The Stop Online Piracy Act (SOPA), AKA H.R. 3261, is an extremely polarizing proposal to change the way that U.S. copyright enforcement works on the web. The supposed goal of SOPA and its sister bill in the Senate, PROTECT IP, is to help protect U.S. copyrights from foreign trespass. Yet the bills could grant powers well beyond those goals to both copyright holders and to the U.S. government.
What follows are my observations after reading both SOPA and PROTECT IP, complete with sourcing and explanations. I make no claim that my observations are exhaustive, but they may be of use for those interested in citing specific problems with SOPA.
SOPA was the more difficult of the two bills to read, in part because of its length and repetitiveness. To a greater extent than PROTECT IP, it references a variety of outside statutes with which I am not familiar. SOPA also has quite a bit of pork in it — but more on that in a moment. Most importantly, the title is the only part of the bill that actually deals with the supposed intent of SOPA.
SOPA’s first section is devoted to provisions attempting to allow the United States government to shut down foreign sites that infringe on copyrights held within the United States. This is a nearly impossible task — U.S. law in general holds no direct sway over foreign entities. Control can only be instituted domestically.

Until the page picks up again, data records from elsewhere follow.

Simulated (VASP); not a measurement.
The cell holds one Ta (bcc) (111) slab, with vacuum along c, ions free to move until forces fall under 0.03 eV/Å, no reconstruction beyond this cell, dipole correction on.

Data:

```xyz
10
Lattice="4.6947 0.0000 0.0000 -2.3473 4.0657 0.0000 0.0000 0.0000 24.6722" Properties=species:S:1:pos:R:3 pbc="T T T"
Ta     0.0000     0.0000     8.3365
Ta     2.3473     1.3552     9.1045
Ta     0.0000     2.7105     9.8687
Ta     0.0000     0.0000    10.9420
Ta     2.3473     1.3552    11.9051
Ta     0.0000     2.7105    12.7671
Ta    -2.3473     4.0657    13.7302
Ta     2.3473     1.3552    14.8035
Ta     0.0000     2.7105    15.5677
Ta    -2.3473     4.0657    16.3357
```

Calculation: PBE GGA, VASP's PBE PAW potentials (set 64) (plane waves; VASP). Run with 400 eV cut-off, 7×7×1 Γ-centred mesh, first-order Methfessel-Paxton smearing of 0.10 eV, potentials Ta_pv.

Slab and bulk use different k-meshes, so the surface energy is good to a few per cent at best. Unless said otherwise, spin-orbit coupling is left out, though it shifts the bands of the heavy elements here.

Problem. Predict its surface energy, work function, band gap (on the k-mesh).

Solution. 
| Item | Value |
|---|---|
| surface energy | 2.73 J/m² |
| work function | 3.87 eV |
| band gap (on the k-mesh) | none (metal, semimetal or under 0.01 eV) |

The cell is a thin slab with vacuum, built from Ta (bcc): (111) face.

SOPA enumerates a pervasive program by which “foreign infringing sites” are to be controlled. It calls upon advertisers to pull all advertisements on foreign infringing sites and to cease financial transactions with such sites, payment networks to do the latter, and search engines to expunge links to the sites. It further requires service providers to cease allowing U.S. extensions of the site to exist.
You may not think this especially outrageous, but consider: the ability to file these suits rests with the federal attorney general (the ability of copyright holders to file suit comes with its own issues and is discussed more in the following section). As to the actual evidence the attorney general needs to start a suit, it’s a little short. There is a clue on page 10 where “foreign infringing sites” are defined as U.S.-directed sites whose owner is “committing or facilitating the commission of criminal violations” punishable under a laundry list of U.S.C. sections. The weasel words: “facilitating the commission.” Section 2319A and B of the U.S.C. are mentioned, for example, and if you look them up you’ll find that they provide against selling unauthorized recordings of live performances. If I am a foreign retailer selling cameras to bootleggers, among other people, am I facilitating the commission of that crime? How about cell phones? What if the site in question is an overseas branch of Ebay where some people sell bootleg American films the way bootleg animé is sold here?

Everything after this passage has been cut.